New Zealand Dollar gains ground to near 0.5800 as US-Iran Presidents signs agreement to end war

Source Fxstreet
  • NZD/USD gains ground to near 0.5790 in Thursday’s Asian session.
  • New Zealand’s Q1 annual GDP beat the estimates. 
  • Fed held interest rates steady and signaled growing support for rate hikes this year.

The NZD/USD pair gains traction to around 0.5790 during the Asian trading hours on Thursday. The New Zealand Dollar (NZD) strengthens against the US Dollar (USD) amid upbeat annual New Zealand Gross Domestic Product (GDP) data and improved risk sentiment. 

Data released by Statistics New Zealand on Thursday showed that the country’s GDP expanded by 0.8% QoQ in the first quarter (Q1) of 2026. This figure followed a 0.5% expansion (revised from 0.2%) in the fourth quarter of 2025 and came in weaker than the expectation of a rise of 0.9%.

On an annual basis, the New Zealand economy grew by 1.5% in Q1 of 2026, compared to a rise of 1.5% (revised from 1.3%) in Q4 of 2025, while beating the estimation of a 1.1% growth.

US President Donald Trump and Iran’s President Masoud Pezeshkian have electronically signed a memorandum of understanding to end the US and Israel’s war on Iran, per Reuters. Both sides said the deal is in effect. Iran and the US are expected to formally sign the MOU to end the war on Friday in Geneva.

The US Federal Reserve (Fed) on Wednesday decided to leave the policy rate in 3.50%-3.75% range at its June policy meeting. The federal funds rate has held there since the US central bank lowered rates by three-quarters of a percentage point in the latter part of 2025. Fed officials signaled the chance of higher rates as they assess the impacts of the Iran war on inflation.
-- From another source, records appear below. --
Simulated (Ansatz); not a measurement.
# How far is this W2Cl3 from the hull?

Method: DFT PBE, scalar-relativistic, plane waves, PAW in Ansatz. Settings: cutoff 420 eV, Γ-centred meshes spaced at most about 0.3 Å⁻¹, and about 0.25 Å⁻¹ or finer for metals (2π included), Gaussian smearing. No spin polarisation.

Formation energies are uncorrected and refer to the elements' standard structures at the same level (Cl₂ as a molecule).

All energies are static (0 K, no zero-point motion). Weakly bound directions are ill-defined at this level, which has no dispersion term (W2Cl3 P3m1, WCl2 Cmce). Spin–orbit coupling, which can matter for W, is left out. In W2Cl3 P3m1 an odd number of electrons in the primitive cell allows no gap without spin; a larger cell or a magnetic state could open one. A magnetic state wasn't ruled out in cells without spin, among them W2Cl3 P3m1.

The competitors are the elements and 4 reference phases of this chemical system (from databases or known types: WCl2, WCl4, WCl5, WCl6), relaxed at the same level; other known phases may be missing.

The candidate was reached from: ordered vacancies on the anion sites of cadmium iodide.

“Persistently high prices are a burden for the American people, but the recent past need not be prologue,” said Kevin Warsh in his debut press conference as chairman. Officials are unambiguous and unanimous. This committee will deliver price stability.”

New Zealand Dollar FAQs

The New Zealand Dollar (NZD), also known as the Kiwi, is a well-known traded currency among investors. Its value is broadly determined by the health of the New Zealand economy and the country’s central bank policy. Still, there are some unique particularities that also can make NZD move. The performance of the Chinese economy tends to move the Kiwi because China is New Zealand’s biggest trading partner. Bad news for the Chinese economy likely means less New Zealand exports to the country, hitting the economy and thus its currency. Another factor moving NZD is dairy prices as the dairy industry is New Zealand’s main export. High dairy prices boost export income, contributing positively to the economy and thus to the NZD.

The Reserve Bank of New Zealand (RBNZ) aims to achieve and maintain an inflation rate between 1% and 3% over the medium term, with a focus to keep it near the 2% mid-point. To this end, the bank sets an appropriate level of interest rates. When inflation is too high, the RBNZ will increase interest rates to cool the economy, but the move will also make bond yields higher, increasing investors’ appeal to invest in the country and thus boosting NZD. On the contrary, lower interest rates tend to weaken NZD. The so-called rate differential, or how rates in New Zealand are or are expected to be compared to the ones set by the US Federal Reserve, can also play a key role in moving the NZD/USD pair.

Macroeconomic data releases in New Zealand are key to assess the state of the economy and can impact the New Zealand Dollar’s (NZD) valuation. A strong economy, based on high economic growth, low unemployment and high confidence is good for NZD. High economic growth attracts foreign investment and may encourage the Reserve Bank of New Zealand to increase interest rates, if this economic strength comes together with elevated inflation. Conversely, if economic data is weak, NZD is likely to depreciate.

The New Zealand Dollar (NZD) tends to strengthen during risk-on periods, or when investors perceive that broader market risks are low and are optimistic about growth. This tends to lead to a more favorable outlook for commodities and so-called ‘commodity currencies’ such as the Kiwi. Conversely, NZD tends to weaken at times of market turbulence or economic uncertainty as investors tend to sell higher-risk assets and flee to the more-stable safe havens.

 

Disclaimer: For information purposes only. Past performance is not indicative of future results.